Ballista A modern distributed compute platform

Ballista 0.3.0

The goal of the 0.3.0 release is to provide a minimum viable product of distributed compute in Rust. It is now possible to run a query that is very close to TPC-H query 1 on a distributed cluster with reasonable performance. Performance and scalability is comparable to Apache Spark (within the range of 2x slower to 2x faster based on initial benchmarks).

Performance tuning will be one of the main areas of focus for the 0.4.0 release.

Please refer to the user guide for installation instructions.

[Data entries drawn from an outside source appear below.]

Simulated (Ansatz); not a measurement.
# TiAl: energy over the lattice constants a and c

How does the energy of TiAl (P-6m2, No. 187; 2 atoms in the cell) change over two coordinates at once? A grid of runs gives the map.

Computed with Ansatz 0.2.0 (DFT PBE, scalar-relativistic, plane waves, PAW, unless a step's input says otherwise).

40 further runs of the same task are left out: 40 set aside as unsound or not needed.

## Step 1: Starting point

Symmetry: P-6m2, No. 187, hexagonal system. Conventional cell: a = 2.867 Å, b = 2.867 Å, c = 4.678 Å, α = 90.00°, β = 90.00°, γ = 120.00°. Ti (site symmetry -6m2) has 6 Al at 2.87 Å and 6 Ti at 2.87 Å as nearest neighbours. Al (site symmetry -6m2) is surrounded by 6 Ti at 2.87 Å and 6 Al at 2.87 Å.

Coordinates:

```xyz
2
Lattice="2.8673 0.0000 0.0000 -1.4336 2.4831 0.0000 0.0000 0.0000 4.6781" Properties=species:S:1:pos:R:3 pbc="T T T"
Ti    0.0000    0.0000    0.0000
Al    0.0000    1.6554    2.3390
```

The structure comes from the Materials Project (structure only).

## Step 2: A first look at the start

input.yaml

This release supports the following operators:

  • Projection
  • Selection
  • Hash Aggregate
  • CSV Table Scan
  • Parquet Table Scan
  • In-memory Table Scan
  • Shuffle

This release supports the following expressions:

  • Column references
  • Literal values
  • Aggregate expressions (MIN, MAX, SUM, AVG, COUNT)
  • Basic math expressions (+, -, *, /)
  • Comparison expressions (<. <=, =, !=, >=, >)
  • Aliased expressions

This release contains the following improvements to the Rust project compared to 0.3.0-alpha-2:

  • Query execution no longer uses async and this has allowed us to remove the dedicated thread in ParquetScanExec.

Known issues:

  • The scheduler is still extremely simple and inefficient.
  • Distributed query performance is not optimized yet.